The New Year greeting to England’s cattle farming industry could be an even bigger bill than they expect for badger culling in attempts to eradicate bovine tuberculosis (bTB). This is why.
The NFU is likely to propose that badgers could be killed over trial areas from 250 to 450 sq Km, up to three times the Coalition Government’s minimum, according to a report in the Farmers’ Weekly. Cattle farmers collectively could have to pay for a full-scale culling programme if the trial was considered effective and humane. The larger areas would be equivalent to squares of 13 miles by 13, but it is not yet possible to estimate the scale of the actual operations because the locations have not been revealed.
However, as a hypothetical example of the work that would need to be undertaken the Badger Trust has been analysing the Cambridgeshire constituency of Mr James Paice, the farming minister. It is described as being “centred on Ely” and a square of 450 sq Km with Ely at its centre contains almost 3,000 fields, not counting gardens and woodlands which could also be a refuge for badgers.
The size of the culling problem in such an area would be this:
FIRST, all the badgers would have to be counted. Contractors would then have to prove that at least 70 per cent had been killed - in a humane manner - over 70 per cent of the territory.
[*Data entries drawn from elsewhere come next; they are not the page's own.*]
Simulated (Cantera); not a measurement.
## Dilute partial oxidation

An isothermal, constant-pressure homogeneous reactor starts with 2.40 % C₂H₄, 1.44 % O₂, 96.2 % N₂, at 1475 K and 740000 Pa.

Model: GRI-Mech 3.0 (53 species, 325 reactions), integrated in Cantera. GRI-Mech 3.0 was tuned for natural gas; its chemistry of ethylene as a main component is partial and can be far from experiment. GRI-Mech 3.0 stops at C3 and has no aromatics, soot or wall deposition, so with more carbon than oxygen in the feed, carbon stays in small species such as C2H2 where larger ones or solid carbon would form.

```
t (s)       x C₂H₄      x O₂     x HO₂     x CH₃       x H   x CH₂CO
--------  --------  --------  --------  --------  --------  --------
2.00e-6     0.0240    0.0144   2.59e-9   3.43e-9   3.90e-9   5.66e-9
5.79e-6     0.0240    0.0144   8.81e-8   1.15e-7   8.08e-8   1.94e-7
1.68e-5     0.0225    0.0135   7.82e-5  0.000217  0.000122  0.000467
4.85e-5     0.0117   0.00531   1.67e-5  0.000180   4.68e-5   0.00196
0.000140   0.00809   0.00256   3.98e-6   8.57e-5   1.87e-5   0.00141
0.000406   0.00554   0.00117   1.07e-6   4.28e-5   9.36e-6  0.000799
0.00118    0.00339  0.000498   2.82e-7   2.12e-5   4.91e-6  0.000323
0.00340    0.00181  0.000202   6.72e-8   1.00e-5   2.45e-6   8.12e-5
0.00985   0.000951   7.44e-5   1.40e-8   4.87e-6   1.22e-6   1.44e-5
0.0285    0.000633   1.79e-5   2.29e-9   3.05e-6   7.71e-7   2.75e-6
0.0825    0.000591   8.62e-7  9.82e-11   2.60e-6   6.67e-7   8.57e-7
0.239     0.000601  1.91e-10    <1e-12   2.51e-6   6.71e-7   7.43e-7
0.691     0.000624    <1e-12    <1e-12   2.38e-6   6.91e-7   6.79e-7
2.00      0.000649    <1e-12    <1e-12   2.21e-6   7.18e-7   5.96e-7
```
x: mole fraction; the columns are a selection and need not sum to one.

SECOND, only then could the projected benefit be a possibility: a mere 16 per cent fewer herds affected over nine years as estimated on data from the £50-million Randomised Badger Culling Trial (RBCT). The Coalition Government has stated that this is the only sufficiently rigorous trial to be taken into consideration.
THIRD, this benefit would need the conditions to be in line with the RBCT. That involved the smaller task of killing in areas of about six miles square over only a few days – not the six weeks announced in the Commons last year nor over larger areas.
FOURTH, synchronising the killings is essential; it would be much harder over the six weeks.
FIFTH, no comparisons with the RBCT results - including the estimated 16 per cent benefit – can be inferred because the effectiveness of free shooting badgers at night has not been rigorously substantiated. It is not comparable with the humane and accountable method of cage trapping followed by shooting in broad daylight as in the RBCT. Furthermore the trials will not produce any reliable data about the effect on bTB.
SIXTH, farmers would have to meet an even more massive bill for sufficiently expert staff to cover larger areas for four years.
Badger culling, if it comes to pass, will represent a triumph of prejudice over science, a triumph of the feel-good factor over commonsense and a triumph of political expediency at the expense of a gullible industry.